I love when Mignola’s in his wheelhouse: a silent, hulking
hero, Nazi super-tech, and confused, good-willed everymen along for the ride.
It’s nothing new -- especially if you’re familiar with the world of B.P.R.D. -- but it sure is fun.
The Obligatory Warning: charred corpses. Not terribly
disturbing, but definitely PG-13.
SPOILERS, fresh and not, ahead.
Sledgehammer 44,
as this site’s three other reviews say, is a new miniseries set in the latter
days of World War II in the expanded Mignola-verse (do we say that?). A group
of GIs in occupied France are assigned to protect an ambulatory WMD, and
they’re not sure how they feel about it. In issue #1, the Sledgehammer suit
lands in France, vaporizes some Nazis, and fights a cool-looking Nazi mech. In
other words, this is Mignola fan eye candy.

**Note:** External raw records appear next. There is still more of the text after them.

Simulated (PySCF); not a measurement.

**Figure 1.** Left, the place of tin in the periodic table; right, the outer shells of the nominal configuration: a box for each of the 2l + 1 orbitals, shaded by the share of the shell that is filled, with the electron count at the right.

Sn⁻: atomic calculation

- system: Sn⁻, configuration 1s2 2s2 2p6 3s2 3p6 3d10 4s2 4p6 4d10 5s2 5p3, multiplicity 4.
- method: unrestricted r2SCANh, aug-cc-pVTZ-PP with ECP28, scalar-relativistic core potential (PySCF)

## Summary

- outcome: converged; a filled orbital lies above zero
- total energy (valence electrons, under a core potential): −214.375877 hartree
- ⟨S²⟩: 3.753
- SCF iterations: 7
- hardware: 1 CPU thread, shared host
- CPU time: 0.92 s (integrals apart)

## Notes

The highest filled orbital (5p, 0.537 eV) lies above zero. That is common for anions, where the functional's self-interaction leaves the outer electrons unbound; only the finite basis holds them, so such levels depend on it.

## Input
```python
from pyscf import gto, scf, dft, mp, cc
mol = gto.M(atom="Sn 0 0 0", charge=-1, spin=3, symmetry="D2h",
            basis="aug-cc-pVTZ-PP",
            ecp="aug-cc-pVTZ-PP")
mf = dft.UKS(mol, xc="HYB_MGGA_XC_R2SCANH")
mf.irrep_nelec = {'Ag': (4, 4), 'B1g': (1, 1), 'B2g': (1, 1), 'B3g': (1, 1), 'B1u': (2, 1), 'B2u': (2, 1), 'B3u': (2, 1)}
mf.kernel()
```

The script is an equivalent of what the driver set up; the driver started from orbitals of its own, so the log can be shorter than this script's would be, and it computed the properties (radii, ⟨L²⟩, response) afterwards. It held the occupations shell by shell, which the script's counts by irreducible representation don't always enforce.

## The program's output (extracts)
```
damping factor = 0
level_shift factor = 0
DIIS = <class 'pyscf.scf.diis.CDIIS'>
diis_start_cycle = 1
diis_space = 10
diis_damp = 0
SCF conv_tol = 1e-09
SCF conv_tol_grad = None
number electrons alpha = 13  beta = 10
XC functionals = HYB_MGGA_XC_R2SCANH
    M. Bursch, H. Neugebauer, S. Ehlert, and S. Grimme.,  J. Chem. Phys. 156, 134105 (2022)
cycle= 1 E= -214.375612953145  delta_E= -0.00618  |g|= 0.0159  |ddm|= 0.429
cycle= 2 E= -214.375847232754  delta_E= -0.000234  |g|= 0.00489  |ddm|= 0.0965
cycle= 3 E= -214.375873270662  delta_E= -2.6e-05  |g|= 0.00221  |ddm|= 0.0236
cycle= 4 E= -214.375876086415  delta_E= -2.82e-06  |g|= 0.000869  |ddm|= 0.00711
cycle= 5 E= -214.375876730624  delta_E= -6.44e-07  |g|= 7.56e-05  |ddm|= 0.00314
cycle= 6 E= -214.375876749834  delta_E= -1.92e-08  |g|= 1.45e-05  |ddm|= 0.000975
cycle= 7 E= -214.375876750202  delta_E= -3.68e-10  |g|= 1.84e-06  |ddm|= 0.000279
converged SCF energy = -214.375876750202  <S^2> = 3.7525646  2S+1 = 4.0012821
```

The art’s terrific. Layout and pacing are particularly
impressive, considering that pp. 3-8 only show a guy waking a few steps and
clanging his hands together. The shifts in perspective and point of view make
that scene, and the book’s others, highly engaging. Jason Latour’s art is
admirably detailed, and though Mignola’s world is traditionally made of craggy,
jagged angles, Latour’s thinner lines and detailed backgrounds still work. My
only sort-of complaint? The noses appear to be on loan from The Vision of Escaflowne. Now, the
promised…
FRESH SPOILERS: which aren’t really spoilers, but elucidate
the context in a way that might affect your reading. If you’ve read the other
stories. And don’t remember them. Enough sentence fragments. The Sledgehammer
suit seems to be the same sort of Vril suit Jim Sacks wore in Lobster Johnson: The Iron Prometheus. I’ve
been only partially in the Mignola loop for awhile, so I’m not sure what other
Vril suit action there’s been between Iron
Prometheus and now. Still, it’s a part of the expanded universe I haven’t
seen for awhile, and continuity’s always a good thing.
Worth the money? Mignola fans, absolutely. Yes also for
casual fans, but skim it first.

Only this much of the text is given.